I thought I was crazy.

Dear Diary,

I had the most awful dream.  I was living back home, but things had changed so much.  I was older, just past thirty, but I didn’t feel very different than I do now.  Except the house was gone.  That’s right, gone.  And Sebastian, and Antonio, they were gone too.  Danielle didn’t love me anymore, she loved some other guy.  Can you believe it?  Everything I’m working for now, every hour I spend going from place to place, every hour of sleep I lose to make sure everyone and everything is taken care of, all of that meant nothing.  It was like what I imagined hell would be like.

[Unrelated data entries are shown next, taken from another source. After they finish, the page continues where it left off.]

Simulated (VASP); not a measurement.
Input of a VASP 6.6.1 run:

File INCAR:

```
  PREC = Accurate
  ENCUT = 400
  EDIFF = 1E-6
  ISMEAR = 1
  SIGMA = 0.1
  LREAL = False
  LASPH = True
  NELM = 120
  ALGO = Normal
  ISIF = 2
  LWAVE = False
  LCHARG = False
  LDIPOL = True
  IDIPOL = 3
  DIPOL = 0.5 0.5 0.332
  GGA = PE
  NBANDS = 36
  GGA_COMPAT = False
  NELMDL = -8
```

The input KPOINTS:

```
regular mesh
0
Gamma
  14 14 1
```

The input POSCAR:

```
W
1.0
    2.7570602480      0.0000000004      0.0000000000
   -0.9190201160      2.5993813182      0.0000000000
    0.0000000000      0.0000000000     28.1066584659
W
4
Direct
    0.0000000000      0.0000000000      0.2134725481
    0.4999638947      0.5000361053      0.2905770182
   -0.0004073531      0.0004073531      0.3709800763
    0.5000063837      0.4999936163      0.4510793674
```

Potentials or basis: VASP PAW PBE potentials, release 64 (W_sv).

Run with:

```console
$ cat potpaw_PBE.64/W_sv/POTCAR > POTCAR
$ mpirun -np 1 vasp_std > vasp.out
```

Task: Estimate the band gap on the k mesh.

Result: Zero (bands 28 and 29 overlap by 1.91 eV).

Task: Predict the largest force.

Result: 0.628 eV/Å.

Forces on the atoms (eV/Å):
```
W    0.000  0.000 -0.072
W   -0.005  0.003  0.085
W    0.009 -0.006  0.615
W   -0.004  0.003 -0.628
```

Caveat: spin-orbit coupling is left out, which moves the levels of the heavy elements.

Look, I know it doesn’t make sense, but it felt so real.  I tried to date, but I was so bad at it.  That part wasn’t surprising really, it’s not as if I had much experience in that department before I got married anyway.  The girls were either too young, or too damaged, or both.  And the couple of times things were just right, I got scared and ran it off.  I felt like I wanted to die, but I stopped myself before I got to the point of no return over and over, because I couldn’t bear the thought of the boys having to grasp that I’m gone and I wouldn’t be coming back.

It made me cry when I woke up.  That’s how real it felt.  I cried softly, and luckily Danielle didn’t wake up, because I’m sure she would have thought I was crazy.  It really made me think.  Things aren’t easy now, but they sure could be a whole lot worse.  It’s one thing to know you could lose something, but it is entirely another to actually feel the loss.  I felt it very keenly, and it awoke a new appreciation for the things I do have, and the value of the things I do to make sure it stays that way.  I know everyone takes things for granted at times, and this nightmare has shown me my time.  I am glad for it, because I will never let that happen to me.

Do you hear me?

I will never let that happen to me.

I will never let that happen to me.

I will never.

I…

it’s not a dream, is it?

I’m breathing.  I can see, I can hear.  I’m still here.  I’m stuck here.  This is real.

Please, I still have a few hours.  Let me wake up from this.  This can’t be real.  So much time has passed, what the hell am I supposed to do now?

it wasn’t supposed to be like this.  i had to learn to be so many things before i learned what those things really mean.  so i learned, but only after they were lost to me.  i got so tired of what i had to do, and i fell asleep.  so here i am, in this very bad dream, that isn’t a dream at all.  but it’s just like those dreams that make you sob and heave.  you scream and scream and scream, and no one understands a fucking thing.

i don’t want to do anything. because this isn’t real.  this didn’t happen. i just have to wake up somehow.  if i act like this is real, then it will be.

i don’t care if it doesn’t make sense to you.  because i never really met you anyway.

im going to cry again.  because i really can’t hold it in.

i’ll just let it get worse.  maybe it’ll end right before i hit the pavement, and then i can breathe again, and awake.

please let me wake up.

please don’t let this be it.

im not okay at all. ever. no matter what i say.